1. One or more computer readable media having stored thereon a Real- Time Control Protocol (RTCP) message, comprising: a first field containing data identifying the RTCP message as being a type that embeds a session description message; a second field containing data that is the session description message for a media presentation; and a third field containing data identifying a length of the RTCP message, generated by summing a length of the first field, a length of the second field, and a length of the third field.
2. One or more computer readable media as recited in claim 1, wherein the session description message is a Session Description Protocol (SDP) session description message.
3. One or more computer readable media as recited in claim 1, wherein the media presentation comprises a multimedia presentation.
4. One or more computer readable media as recited in claim 1, further comprising: one or more RTP-State blocks, each RTP-State block identifying RTP- specific information about a media stream of the media presentation; and the third field containing data identifying the length of the RTCP message, generated by summing the length of the first field, the length of the second field, the length of the third field, and a length of the one or more RTP-State blocks.
5. One or more computer readable media as recited in claim 1, further comprising: a fourth field containing data that identifies a version of RTP (Real-Time Transport Protocol) being used to stream the media presentation; and the third field containing data identifying the length of the RTCP message, generated by summing the length of the first field, the length of the second field, the length of the third field, and a length of the fourth field.
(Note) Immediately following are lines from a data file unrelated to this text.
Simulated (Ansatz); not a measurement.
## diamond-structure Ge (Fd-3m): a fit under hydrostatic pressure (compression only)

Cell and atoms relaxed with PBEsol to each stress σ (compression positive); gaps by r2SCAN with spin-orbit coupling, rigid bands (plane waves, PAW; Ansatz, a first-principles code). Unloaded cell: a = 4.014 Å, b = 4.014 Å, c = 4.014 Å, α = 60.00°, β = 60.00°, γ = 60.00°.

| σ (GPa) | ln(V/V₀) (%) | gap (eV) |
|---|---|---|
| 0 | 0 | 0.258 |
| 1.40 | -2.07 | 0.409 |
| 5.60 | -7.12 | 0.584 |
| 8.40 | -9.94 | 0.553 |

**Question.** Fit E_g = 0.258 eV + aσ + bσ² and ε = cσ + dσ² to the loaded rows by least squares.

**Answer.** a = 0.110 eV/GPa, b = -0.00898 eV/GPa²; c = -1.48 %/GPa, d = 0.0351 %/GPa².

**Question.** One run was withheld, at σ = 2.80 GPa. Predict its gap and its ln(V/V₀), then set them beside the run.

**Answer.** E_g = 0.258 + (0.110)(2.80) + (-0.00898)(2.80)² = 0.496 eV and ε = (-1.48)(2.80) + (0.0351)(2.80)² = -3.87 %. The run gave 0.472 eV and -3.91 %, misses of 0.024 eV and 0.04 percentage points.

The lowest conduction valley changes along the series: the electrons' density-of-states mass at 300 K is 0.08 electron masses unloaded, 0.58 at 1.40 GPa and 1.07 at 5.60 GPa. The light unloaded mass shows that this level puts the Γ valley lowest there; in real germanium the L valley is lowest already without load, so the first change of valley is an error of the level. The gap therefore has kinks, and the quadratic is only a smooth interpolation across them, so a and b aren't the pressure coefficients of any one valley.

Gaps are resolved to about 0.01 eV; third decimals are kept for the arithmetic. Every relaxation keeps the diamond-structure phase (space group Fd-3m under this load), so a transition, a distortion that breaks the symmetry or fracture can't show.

6. One or more computer readable media as recited in claim 1, further comprising: a fourth field containing data identifying whether additional padding is included in the RTCP message; and the third field containing data identifying the length of the RTCP message, generated by summing the length of the first field, the length of the second field, the length of the third field, and a length of the fourth field.
7. One or more computer readable media as recited in claim 1, further comprising: a fourth field containing data identifying whether the data in the second field has been compressed; and the third field containing data identifying the length of the RTCP message, generated by summing the length of the first field, the length of the second field, the length of the third field, and a length of the fourth field.
8. One or more computer readable media as recited in claim 1, further comprising: a fourth field containing data identifying the session description message and an address of a sender of the session description message; and the third field containing data identifying the length of the RTCP message, generated by summing the length of the first field, the length of the second field, the length of the third field, and a length of the fourth field.
9. One or more computer readable media as recited in claim 8, wherein the data identifying the session description message and the address of the sender of the session description message comprises a check-sum calculated over the session description message and the address of the sender of the session description message.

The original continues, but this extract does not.